Top Five Tracks to Hear This Weekend
To put a spring in your step and a boogie in your groove.
Laura Marling soars with her latest work of staggering genius, a couple of Sydney's best-kept secrets wow with new material, and Perth producer Sid Pattni wants to get you pregnant. Don't be one of those people who stumbles exhausted into the weekend — these five tracks will put a spring in your step and a boogie in your groove.
1. 'When Brave Bird Saved' - Laura Marling
Okay, I'm cheating slightly with the five songs thing, as this video is built around the first four songs of Marling's fourth album, Once I Was an Eagle (out May 27). With this album Marling confirms her incredible talent, her songs full of dense symbolism and metaphor while at the same time being utterly human and relateable. Marling could well be the finest songwriter of her generation, and there are plenty of people who agree with me.
2. 'It's Coming' / 'Sure Thing' - Oscar Key Sung
Oscar Key Sung is the new project from Oscar Slorach-Thorn, who's half of spare, sugary R&B duo Oscar + Martin. (He's Oscar.) Both tracks up so far are killer, but it's especially worth checking out 'Sure Thing', a cover of a track by R&B's best kept secret: Miguel.
3. 'Canker' / 'If It Works' - Cull
Canker is what happens when Tame Impala and Jeff Buckley and some wolves all take acid together and everything goes horribly right; 'If It Works' is a looser, heavier, longer beast. This Sydney act have been around all of about three months but their strike rate's already kinda undeniable.
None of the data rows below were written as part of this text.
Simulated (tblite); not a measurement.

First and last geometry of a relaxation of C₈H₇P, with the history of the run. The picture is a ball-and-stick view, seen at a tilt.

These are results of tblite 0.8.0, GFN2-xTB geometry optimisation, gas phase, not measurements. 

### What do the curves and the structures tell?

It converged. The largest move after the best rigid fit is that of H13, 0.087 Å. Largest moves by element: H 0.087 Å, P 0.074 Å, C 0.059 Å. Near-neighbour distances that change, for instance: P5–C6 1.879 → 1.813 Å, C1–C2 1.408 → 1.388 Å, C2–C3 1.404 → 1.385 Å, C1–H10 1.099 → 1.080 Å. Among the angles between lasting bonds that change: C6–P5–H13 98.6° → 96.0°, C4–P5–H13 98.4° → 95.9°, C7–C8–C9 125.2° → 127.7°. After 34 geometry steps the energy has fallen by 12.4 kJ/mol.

4. 'Mr. Alpha' - Sid Pattni featuring Whisky Winter
This week's Shut Up and Take My Money award goes to this immaculate conception of a jam from Perth producer Sid Pattni. It feels warm and elemental, all glassy shimmers and lazy claps, as the vocals (by guesting duo Whisky Winter) fade between treated and natural tones, distant and intimate at once. If this is what Flume hath wrought, bring it the fuck on.
5. 'Contact' - Daft Punk
No matter what you think of the new Daft Punk album, there's no doubt it was a departure from the French duo's usual crunching riffs and apocalyptic beats — except for 'Contact'. The last song on the album is an absolute monster, and uniquely Daft Punk, and this video (recorded at the Wee Waa Agricultural show by our friends at Castle Awesome) shows just what impact it has on an audience. It starts with a recording of astronauts from Apollo 17 talking about what the earth looks like from space; the anticipation builds as the Phantom of the Opera organs do, and by the time the beat finally drops the whole crowd is at fever pitch, leaping up and down in rapture.